The best picture books of 2015
Here are our top ten picture books of the year, voted for by Readings staff. Displayed in no particular order.
Mr Huff by Anna Walker
Anna Walker’s latest picture book is a beautiful insight into that ‘huffy’ feeling; you know, when nothing is turning out right, and it definitely isn’t going to be your day? The tale is uplifting, but isn’t magically solved in the end – a more realistic, relatable outcome for children and adults. A beautiful story in itself, it is perfect for opening up discussion about emotions with those 4 and up.
- Jo Boyce
The Day the Crayons Came Home by Drew Daywalt & Oliver Jeffers
They’re back! Those cheeky crayons who left Duncan for all sorts of silly reasons a couple of years ago have decided that they will forgive him and join his happy house once again. This is laugh-out-loud storytelling at its best! Adults and children will chuckle at the many bizarre apologies that the crayons invent to get back in favour with Duncan.
The Marvellous Fluffy Squishy Itty Bitty by Beatrice Alemagna
Illustrator and writer Beatrice Alemagna is an emerging star on the world picture book scene. Witty, delightful and inventive, The Marvellous Fluffy Squishy Itty Bitty is the story of one child’s big day in Paris in search of the perfect present. If you were charmed by the film Amélie, prepare to be thrilled by five-year-old Edith and the joy she brings. For ages 3 and up.
The Underwater Fancy Dress Parade by Davina Bell
The day before the Underwater Fancy-Dress Parade, Alfie gets that funny feeling in his tummy. He’d like to wear his special starfish costume but after terrible nightmares he just knows he can’t. His mum isn’t mad; she takes him to the aquarium where he spots a shy little clownfish. This utterly gorgeous book gently and lovingly explores the social anxiety experienced by so many kids, and makes a wonderful present for kids aged 3–7.
A River by Marc Martin
This is an important picture book for curious children and adults to share. A River reminds us that nature is an integral part of reading and storytelling magic. Marc Martin’s wonderful illustrations take readers on a dreamy journey along a river through freeways, farmlands, forests, jungles and the ocean. Both the natural landscapes and the cityscapes feel intimately connected to our world, no matter our location. A beautiful picture book for ages 4 and up.
Most Wonderful Thing in the World by Vivian French & Angela Barrett
Oh my, this book is so pretty and the detail so exquisitely delightful, I didn’t want it to end.A young princess will be wed as soon as a suitable husband is chosen by her parents, but before this happens she requests the freedom to explore the city outside the castle. What the princess discovers, and her parents come to understand, in this enchanting story is that true love should triumph over material riches any old day and that is a wonderful thing! Ages 3 and up.

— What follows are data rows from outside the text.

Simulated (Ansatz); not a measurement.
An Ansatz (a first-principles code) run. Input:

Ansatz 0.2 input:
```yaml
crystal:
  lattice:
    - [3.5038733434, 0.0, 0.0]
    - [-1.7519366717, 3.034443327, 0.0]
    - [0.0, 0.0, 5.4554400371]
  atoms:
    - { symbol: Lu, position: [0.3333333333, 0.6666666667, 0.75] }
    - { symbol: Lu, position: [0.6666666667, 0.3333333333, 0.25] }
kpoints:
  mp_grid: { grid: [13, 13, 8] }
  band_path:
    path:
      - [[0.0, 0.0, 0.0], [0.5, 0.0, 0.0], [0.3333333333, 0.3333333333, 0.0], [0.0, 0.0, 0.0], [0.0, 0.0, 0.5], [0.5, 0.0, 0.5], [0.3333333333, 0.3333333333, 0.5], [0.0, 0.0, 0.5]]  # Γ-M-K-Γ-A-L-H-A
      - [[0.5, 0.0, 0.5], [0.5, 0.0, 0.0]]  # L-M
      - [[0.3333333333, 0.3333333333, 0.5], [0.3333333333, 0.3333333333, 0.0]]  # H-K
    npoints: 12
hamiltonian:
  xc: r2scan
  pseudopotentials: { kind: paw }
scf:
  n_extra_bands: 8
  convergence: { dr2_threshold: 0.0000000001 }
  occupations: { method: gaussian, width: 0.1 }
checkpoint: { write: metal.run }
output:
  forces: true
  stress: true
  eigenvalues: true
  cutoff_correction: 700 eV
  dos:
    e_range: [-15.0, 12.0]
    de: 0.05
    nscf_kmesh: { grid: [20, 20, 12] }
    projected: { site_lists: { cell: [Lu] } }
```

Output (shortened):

Tree: Seasons Come, Seasons Go by Britta Teckentrup
One tree, four seasons, so many changes reflecting the magic of nature. Peek through the cutaways in this gorgeous book to reveal the bountiful activity in this grand tree. As the year progresses the landscape changes, the tree transfigures in shape and colour and the wildlife comes and goes. I love the pleasing palette and the gentle accompanying rhyme of Tree and I love the steadfast owl observing all. Pure arboreal delight for ages 2 and up.
Bob, The Railway Dog by Corinne Fenton & Andrew McLean
The first time I read this heady story about a train-loving dog who travelled Australia and was welcomed in guards’ vans and station masters’ offices wherever he went, it felt so free and open-hearted and adventurous. It was everything our risk-averse, success-focused, electronic-device-entertained world is not. It’s wonderful. You can feel the heat and dust and the open space, love the little dog’s free but loving spirit and relish the fact that it is based on a true story!
Butterfly Park by Elly Mackay
This is a truly beautiful book about community, nature and the determination of one girl to bring butterflies to her town. The intricate paper-cut illustrations by author-illustrator Elly MacKay are amazing, creating a magical story that will be enjoyed by both adult and child.
How the Sun Got to Coco’s House by Bob Graham
From the North Pole to the eye of a whale, follow the sun across the world as it makes it way to Coco’s house. Bob Graham’s latest picture book delightfully depicts how the sun, no matter where in the world, connects us all. Beautifully illustrated, with lots to look at on each page, this picture book will enchant readers of all ages.